The Hell of the Florida Straits
The trauma did not end at the docks. The reality of the Mariel Boatlift was a maritime nightmare engineered by the Cuban state.
- Overcrowded Death Traps: The boats arriving from Miami to pick up relatives were hijacked by the Cuban military. Shrimping vessels designed to hold 15 people were violently packed with 100 to 150 individuals at gunpoint.
- The Splitting of Families: To inflict maximum psychological pain, State Security agents (G-2) deliberately split families at the boarding ramps. Wives were shoved onto boats while their husbands were detained; mothers were forced to set sail while their screaming children were left standing on the docks.
- The Unforgiving Sea: Because the boats were overloaded and often unseaworthy, not everyone made it to the other side. Many capsized in the unpredictable storms of the Florida Straits, swallowing countless lives.
When the survivors finally reached Key West, Florida, they were physically safe but emotionally shattered. Public domain records from U.S. Coast Guard and immigration intake interviews capture the raw devastation of the arrivals. A widely documented, representative testimony from the intake processing reads:
Archival Refugee Testimony (Spanish): “El viaje fue un infierno. Nos metieron a la fuerza, más de cien personas en un bote para quince. Vi a madres gritando porque la Seguridad del Estado las obligó a subir sin sus hijos. A muchos se los tragó el mar. Nos botaron como perros, lo perdimos todo.”
English Translation: “The journey was hell. They forced us in, more than a hundred people in a boat for fifteen. I saw mothers screaming because State Security forced them to board without their children. The sea swallowed many of them. They threw us out like dogs, we lost everything.”

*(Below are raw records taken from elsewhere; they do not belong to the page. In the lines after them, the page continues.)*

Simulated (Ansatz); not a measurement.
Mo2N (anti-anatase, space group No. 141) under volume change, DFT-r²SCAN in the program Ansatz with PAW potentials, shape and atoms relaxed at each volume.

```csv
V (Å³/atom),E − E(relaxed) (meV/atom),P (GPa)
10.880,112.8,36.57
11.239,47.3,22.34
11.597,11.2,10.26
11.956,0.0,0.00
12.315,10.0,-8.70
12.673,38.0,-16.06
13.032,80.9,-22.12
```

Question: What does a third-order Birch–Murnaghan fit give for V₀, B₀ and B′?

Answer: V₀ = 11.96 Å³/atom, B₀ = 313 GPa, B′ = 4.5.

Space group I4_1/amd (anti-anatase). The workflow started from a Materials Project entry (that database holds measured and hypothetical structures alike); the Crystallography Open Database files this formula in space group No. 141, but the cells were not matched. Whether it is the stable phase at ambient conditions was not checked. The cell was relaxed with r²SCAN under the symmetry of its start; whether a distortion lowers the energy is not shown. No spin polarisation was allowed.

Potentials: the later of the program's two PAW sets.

The Anguish of the Survivor: Arriving on dry land did not end the torment; it only shifted its shape. For those who reached the United States, physical safety was immediately eclipsed by a profound, agonizing longing for the families ripped from them at the docks. They suffered an internal exile—an incurable, weeping nostalgia for a homeland that had violently rejected them. They were free, yet their hearts remained captive, bleeding for an island governed by their abusers.
The Special Period and the 1990s Crisis
The trauma of mass exodus repeated itself a decade later. In 1991, the collapse of the Soviet Union meant Cuba lost its primary benefactor overnight, plunging the island into a catastrophic economic depression know in history as “Período Especial” or “Special Period” in English.
Subsidized oil, food, and machinery vanished. The country went dark, with rolling blackouts lasting up to 16 hours a day. Severe malnutrition took hold and desperation forced citizens to invent meals out of nothing, boiling grapefruit rinds to simulate meat.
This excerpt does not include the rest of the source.